Pressure Makes Perfect

An interview with Valerie Graves


in Features

I met with Valerie Graves before her interview with Paula Marantz Cohen on The Drexel Interview. She exuded a calm and poised excitement about having so many people discussing her new book. Her memoir, Pressure Makes Diamonds: Becoming the Woman I Pretended to Be, takes a new approach to the average rags-to-riches story — mostly because Graves doesn’t come from rags at all. She starts off in a middle-class, loving family that supported her intelligence and her journey to becoming the woman she is now. Her story isn’t just about gaining success, but about how to reach back and create spaces for other women of color in advertising. Our interview was conducted in two parts, both before and after her interview with Dean Cohen. This interview was edited for length and clarity.

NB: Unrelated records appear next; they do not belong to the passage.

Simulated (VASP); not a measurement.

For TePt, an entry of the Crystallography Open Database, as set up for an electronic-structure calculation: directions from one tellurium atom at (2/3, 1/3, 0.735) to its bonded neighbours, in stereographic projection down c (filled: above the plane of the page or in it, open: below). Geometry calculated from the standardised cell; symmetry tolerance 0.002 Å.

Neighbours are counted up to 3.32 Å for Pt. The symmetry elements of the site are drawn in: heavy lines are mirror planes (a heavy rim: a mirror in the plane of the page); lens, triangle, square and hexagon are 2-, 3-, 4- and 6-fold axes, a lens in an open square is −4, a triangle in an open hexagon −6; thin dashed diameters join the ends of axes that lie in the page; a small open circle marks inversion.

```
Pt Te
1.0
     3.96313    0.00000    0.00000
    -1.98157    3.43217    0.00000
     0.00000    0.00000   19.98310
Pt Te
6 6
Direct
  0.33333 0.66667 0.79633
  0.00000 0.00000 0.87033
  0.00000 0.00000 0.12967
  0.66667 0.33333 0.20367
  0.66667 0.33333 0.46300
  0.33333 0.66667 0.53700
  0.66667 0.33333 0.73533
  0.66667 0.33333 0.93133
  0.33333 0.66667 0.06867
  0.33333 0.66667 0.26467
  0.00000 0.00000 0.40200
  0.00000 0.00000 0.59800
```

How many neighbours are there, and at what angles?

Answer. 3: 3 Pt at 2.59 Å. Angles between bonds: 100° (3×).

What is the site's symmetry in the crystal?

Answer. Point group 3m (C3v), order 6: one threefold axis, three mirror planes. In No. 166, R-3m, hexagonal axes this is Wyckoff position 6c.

BW: I noticed that you are very visual in your language. Do you think that’s because of your work in advertising?

VG: That’s possible, because as a creative director I had to really focus on being more visual. I came to being a creative director from being a writer. I had to go to study film and learn how to be a more visual person. I take it as a great compliment that you find my work visual, ’cause that is the part that I probably had to work at hardest: to remember to be descriptive.

BW: Which job do you like more: being a writer or being in advertising? Do you have a preference?

VG: I don’t have a preference. I’ve kind of been some sort of writer my entire life. Being a copywriter in advertising is still to be a writer, and there are times when you even get to write something that’s longer.

The wonderful thing about being a writer at this stage of my life is that advertising is one of those businesses they refer to as a young person’s business, and it’s really true. There is an expiration date on an advertising career, and the thing I love about being a writer is that I can do it for as long as I want to do it, for as long as I live, and I have no client. I love it.


BW: Toward the beginning of your book, you talk about a meeting where you called yourself a token. Do you ever still feel that way in writing or while working in advertising?

VG: I have become accustomed over the years to being the only black person in a lot of settings. Generally, I’m the only black person when I arrive and I’m not when I leave, or I’m not after a while, which is something that I kind of dedicate myself to.

I don’t think of myself as being there as a token, but I do think I’m very aware of myself being there as the only black person and the bringer of insights that my colleagues . . . I’m continually amazed at how little insight my colleagues have. To say to them, “You know, that character in the commercial who’s a basketball player — there’s another role for a doctor. You know, that person could be black too.” Never occurred to them. You know, that sort of thing happens to me a lot in that type of setting.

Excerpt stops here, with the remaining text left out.